Let $R = \{m+n\sqrt{2} \mid m,n\in\mathbb Z\}$ and let $I = \{m+n\sqrt{2} \mid n\in\mathbb Z, m\in 2\mathbb Z\}$
$(a)$ show that $I$ is an ideal of $R$.
$(b)$ Find the well known commutative ring to which $R/I$ is isomorphic. Hint: How many congruence classes does $I$ determine?
To show that $I$ is an ideal of $R$, I need to show that $I$ is closed under addition and subtraction under multiplication by a member of $R$, which is fairly simple.

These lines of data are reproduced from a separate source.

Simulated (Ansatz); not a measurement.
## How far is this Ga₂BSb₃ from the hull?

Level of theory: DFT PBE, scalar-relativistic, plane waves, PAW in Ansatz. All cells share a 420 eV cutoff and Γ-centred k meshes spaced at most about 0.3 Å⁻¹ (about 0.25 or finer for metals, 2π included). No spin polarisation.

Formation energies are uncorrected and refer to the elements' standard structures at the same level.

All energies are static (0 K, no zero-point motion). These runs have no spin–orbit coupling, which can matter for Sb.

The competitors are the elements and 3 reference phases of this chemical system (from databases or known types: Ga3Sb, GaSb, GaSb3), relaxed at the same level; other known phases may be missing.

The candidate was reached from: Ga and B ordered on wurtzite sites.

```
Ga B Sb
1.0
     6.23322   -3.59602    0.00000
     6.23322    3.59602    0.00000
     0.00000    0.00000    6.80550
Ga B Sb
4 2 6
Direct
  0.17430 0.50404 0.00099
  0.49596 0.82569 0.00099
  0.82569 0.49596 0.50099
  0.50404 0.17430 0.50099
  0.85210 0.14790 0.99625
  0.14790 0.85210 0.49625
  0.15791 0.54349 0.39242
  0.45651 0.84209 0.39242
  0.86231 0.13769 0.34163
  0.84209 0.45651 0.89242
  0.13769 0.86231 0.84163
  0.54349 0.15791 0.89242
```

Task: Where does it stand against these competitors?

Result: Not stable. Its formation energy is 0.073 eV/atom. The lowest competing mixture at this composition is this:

For part $(b)$ I believe that $R/I$ is isomorphic to $\mathbb{Z}_2$ but I have no idea how construct the isomorphism.
Any help is appreciated!
Your instincts are correct. To me it makes things easier to write them out as quotients:
$R=\mathbb Z[x]/(x^2-2)$ is your original ring, where $x$ is "$\sqrt 2$" in the quotient.
As for $I$, it is (if you examine it) the ideal generated by $2$ and $x$ in $R$. So you are looking at the quotient
$(\mathbb Z[x]/(x^2-2))/(2 + (x^2-2), x+(x^2-2))\cong \mathbb Z[x]/(2,x)\cong \mathbb Z/(2)$
via the third isomorphism theorem.
Of course, the homomorphism to use the first isomorphism theorem is the obvious one: $m+n\sqrt{2}\mapsto m\pmod 2$.